Genus Explores Metal Artisanship with the GNS in Damascene Titanium
Genus Explores Metal Artisanship with the GNS in Damascene Titanium


Genus Explores Metal Artisanship with the GNS in Damascene Titanium

After introducing a new way of looking at and telling time with orbital hours and minutes, which garnered the Mechanical Exception Prize at the 2019 Grand Prix d’Horlogerie de Genève (GPHG), Genus explores the world of metal artisanship.

The Genus GNS1.2 TD is carved from a block of Damascene Titanium, the work of expert metalsmithing. Thus, the complex representation of time in flux belonging to Genus finds itself echoed by the moiré, undulating, changing appearance where color nuances make each piece unique by the very nature of this craft. A fusion of ancestral technique and modern material, an association between creator and wearer – Genus takes an approach to watchmaking that truly defies the conventional.

In 2019, Genus opened the first chapter of its story with two remarkable timepieces, the GNS1.2 WG and the GNS1.2 RG. A decade of research, two inventions and three years of development went into these watches. Two patents lay down the basic principles of the innovative mechanism that underpin the watch’s free-flowing time display. It is a movement characterized, first and foremost, by its novel complication for indicating time. No dial, no hands. Genus quite simply invented an unprecedented way of telling time – the mechanism as dramatic performance.

The innovation behind this display complication and its underlying mechanism was imagined, technically, in a completely new and daring way. A new stone humbly brought to the edifice of Swiss horological heritage by the man who invented it, the master watchmaker, Sébastien Billières. An approach first rewarded by the recognition of his peers by the attribution of the prestigious and coveted Mechanical Exception Prize at the Grand Prix d’Horlogerie de Genève (GPHG) in 2019.

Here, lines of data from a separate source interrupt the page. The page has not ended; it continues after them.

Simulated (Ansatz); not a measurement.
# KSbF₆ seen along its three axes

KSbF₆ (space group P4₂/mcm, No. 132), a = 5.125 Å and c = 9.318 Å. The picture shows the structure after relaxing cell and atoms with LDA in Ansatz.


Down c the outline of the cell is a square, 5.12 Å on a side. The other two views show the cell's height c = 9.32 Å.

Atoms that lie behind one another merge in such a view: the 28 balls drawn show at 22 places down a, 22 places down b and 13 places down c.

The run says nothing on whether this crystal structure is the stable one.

Genus GNS Damascene titanium front and back

Twelve satellites, one for each hour. They make a complete revolution along the periphery of the movement, at the crystal’s edge, once every 12 hours. The fixed white arrow on the left, in front of which the satellites scroll, points to the current hour. To remain in the reading direction, the satellites reorient themselves and pivot 90 degrees every three hours. The hour numbers – molded in Super-LumiNova and affixed to the revolving time-indicating satellites – are the result of meticulous development and design.

After white gold and rose gold, Genus ventures into new territory for watchmaking with a damascened titanium case, hence the name GNS1.2 TD (Titane Damassé). Applying the Damascus smithing technique to titanium requires a rare savoir-faire. In fact, the skill is listed in the Inventory of Intangible Cultural Heritage in France. It is craftsmanship elevated to art, true artisanship, the domain of only the best metalsmiths. It has similarities with the working method of Mokume-gane in Japan, where the method has been used for making katana sword blades since the early 17th century.

Folds Within Folds

The art of damascening consists of forging sheets of metal layer by layer. After having been hammered, each sheet is folded back upon itself, and the operation is repeated as many times as necessary – one might say like preparing the laminated dough used for puff pastry. This homogeneous ‘stacking’ of homogeneous layers, each one annealed between each fold, gives the material an entirely new, very particular aspect. Each incision, each bevel into the edge of the damascened metal reveals the strata, the shapes, the undulations, the unique character of each layer.

Genus GNS Damascene Titanium forging process

The difficult work, at the heart of the forge's embers, of folding and layering is usually done with iron or steel for katana blades. Although 40% lighter, titanium is three times harder and can be forged at temperatures 300 degrees higher than for conventional watchmaking steel. This makes the method, which remains largely manual, quite laborious, and complex. In addition, to further enrich the appearance of this basic material, Genus works with layers of various titanium alloys, each of which exhibits a different tint and reaction to heat. The colorful effect is rendered even more visually arresting by the final heat treatment that determines the general tone of the metal block, along with its subtle differences in tints and hues.

Bespoke Colors and Contrasts

Each part of the GNS1.2 TD’s casing is cut at an angle to achieve a different, unique appearance. Genus then works to coordinate the different parts that make up a watch. Here, the intimate relationship between Genus and the wearer again comes into play. Indeed, the future owner is invited to attend the ‘damascene revelation’ by open flame at the Genus workshop in Geneva and will be able to intervene directly in the coloring as well as decide on a particular surface finish: matte, satin or polished. Only the owner shall be privy to the secrets of the manufacturing process and the artisans' skills.

A Movement Preserved

At the core of the GNS1.2 TD, the same heart, the same brain as in the GNS1.2 WG – the 18-karat gold in-house caliber that was awarded the Mechanical Exception Prize at the Grand Prix d’Horlogerie de Genève (GPHG) in 2019.

Creativity, innovation, singularity being the intrinsic values of Genus, the caliber 160W-1.2 forms the natural foundation of this authentic, genuine, and sincere watchmaking approach.

Particularly attentive to its customers, and always receptive to their wishes and preferences, Genus has made several adjustments to its masterpiece. For instance, the orientation of the ‘genera’ – the hallmark free-moving elements that flow in a pattern to indicate the tens-of-minutes – can now be personalized. They can be set straight or inclined, depending on the wearer's aesthetic preference for the watch. This option can provide a more comfortable legibility for some owners.

In addition, Genus adjusted the curvature of the sapphire crystal which eliminated the perceived ridges on the upper perimeter. This mitigates any visual distortion of the hour indices, thereby improving clarity of the timekeeping mechanism.